Pink Floyd - Saucerful Of Secrets (Album Cover) © Pink Floyd, EMI Harvest, 1968.
Aubrey 'Po' Powell and Storm Thorgerson were part of the Cambridge 'set' of the 1960s, which comprised various members of Pink Floyd, including a young Syd Barrett, plus assorted philosopers, film-makers, playwrights and poets.
Po was studying film technique at the London Film School, while Storm was at the Royal College of Art doing a degree course in film and television. Their friends in Pink Floyd were having modest success as the house band at the UFO club in London's Tottenham Court Road, were under contract with EMI, and had a couple of hit singles. In 1968 the Floyd asked Po and Storm to design the cover for their second album, A Saucerful Of Secrets (above). Having never designed an album cover before they were far from daunted. Their design experience had so far consisted of photographing their friends in period costume and cowboy outfits to grace the covers of paperback books. Utilizing the photography department's facilities at the Royal College of Art and knocking up a makeshift darkroom in Po's flat, they managed to produce the first of mny fantastic album covers.

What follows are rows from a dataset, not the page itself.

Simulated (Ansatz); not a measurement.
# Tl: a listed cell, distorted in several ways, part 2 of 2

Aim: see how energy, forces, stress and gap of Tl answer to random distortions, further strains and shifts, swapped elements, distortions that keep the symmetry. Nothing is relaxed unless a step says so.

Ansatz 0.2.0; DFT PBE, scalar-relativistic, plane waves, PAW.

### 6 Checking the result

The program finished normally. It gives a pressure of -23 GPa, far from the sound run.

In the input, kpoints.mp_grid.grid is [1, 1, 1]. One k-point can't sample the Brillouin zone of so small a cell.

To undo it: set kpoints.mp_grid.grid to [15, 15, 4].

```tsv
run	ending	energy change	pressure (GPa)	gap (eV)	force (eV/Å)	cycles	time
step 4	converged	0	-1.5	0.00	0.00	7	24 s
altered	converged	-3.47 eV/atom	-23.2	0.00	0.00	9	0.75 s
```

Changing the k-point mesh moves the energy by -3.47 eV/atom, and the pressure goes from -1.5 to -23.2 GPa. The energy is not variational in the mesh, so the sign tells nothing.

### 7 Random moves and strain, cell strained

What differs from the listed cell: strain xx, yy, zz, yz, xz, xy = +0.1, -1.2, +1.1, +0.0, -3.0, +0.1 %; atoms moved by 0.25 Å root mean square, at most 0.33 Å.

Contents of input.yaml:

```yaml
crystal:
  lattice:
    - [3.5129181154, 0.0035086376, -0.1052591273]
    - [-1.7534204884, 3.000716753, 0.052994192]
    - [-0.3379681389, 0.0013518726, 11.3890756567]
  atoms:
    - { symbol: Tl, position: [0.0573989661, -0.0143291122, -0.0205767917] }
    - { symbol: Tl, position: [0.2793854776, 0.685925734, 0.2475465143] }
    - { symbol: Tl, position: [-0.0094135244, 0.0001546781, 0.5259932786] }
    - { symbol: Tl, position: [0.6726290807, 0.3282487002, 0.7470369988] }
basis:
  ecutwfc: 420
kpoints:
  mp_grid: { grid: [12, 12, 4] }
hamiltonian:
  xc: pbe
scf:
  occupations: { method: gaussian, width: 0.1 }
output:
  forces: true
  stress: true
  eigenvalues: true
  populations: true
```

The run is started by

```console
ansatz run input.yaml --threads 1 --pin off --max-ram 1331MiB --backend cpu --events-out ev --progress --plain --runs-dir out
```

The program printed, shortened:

Po and Storm took studio space in Denmark Street, the 'Tin Pan Alley' of London - a street full of guitr shops, rehearsal roooms and agents, ideally located halfway between EMI in Manchester Square and CBS in New Oxford Street. The studio though, was far from glamorous. The building had served as offices for jobbing song writers but before that, so it was rumoured, it was a leper colony. At £7.00 a week rent they weren't complaining.
Having started out under the wonderful moniker Consciosness Incorporated (yes, really), Po and Storm called their new studio Hipgnosis - a word they had seen scribbled on a wall of their flat by an acquaintance, Adrian Haggard.
Most of the work Hipgnosis was photo-based surrealism with splashes of post-hippy hallucinogenic imagery. It had very little, if any, affinity with what was happening on the West Coast of America - in much the same way that 1960s 'swinging' London was poles apart in style from Haight Ashbury, San Francisco.
Following A Saucerful of Secrets, EMI commissioned Hipgnosis to produce more album sleeves, notably for Pink Floyd. These included covers for Ummagumma, the soundtrack to More, and Atom Heart Mother, but it was 1973's The Dark Side of the Moon (below) that puttheir name on the map.
A lot of Hipgnosis' imagery was a mix of Magritte and visual puns. Images were often created from montaged photos intricately cut out and stripped together, then re-photographed and retouched, as in Led Zeppelin's Houses of the Holy. What made the images even more surreal was that everything was in sharp focus - the background, the foreground, the lot.
By 1974 Hipgnosis had been joined by Peter Christopherson, who brought with him great technical knowledge and superb lighting skills. They worked closely, too, with illustator ad designer George Hardie of NTA studios, Covent Garden. Other designers who collaborated with Hipgnosis were illustrator Colin Elgie, ace retoucher Richard Manning, and Richard Evans.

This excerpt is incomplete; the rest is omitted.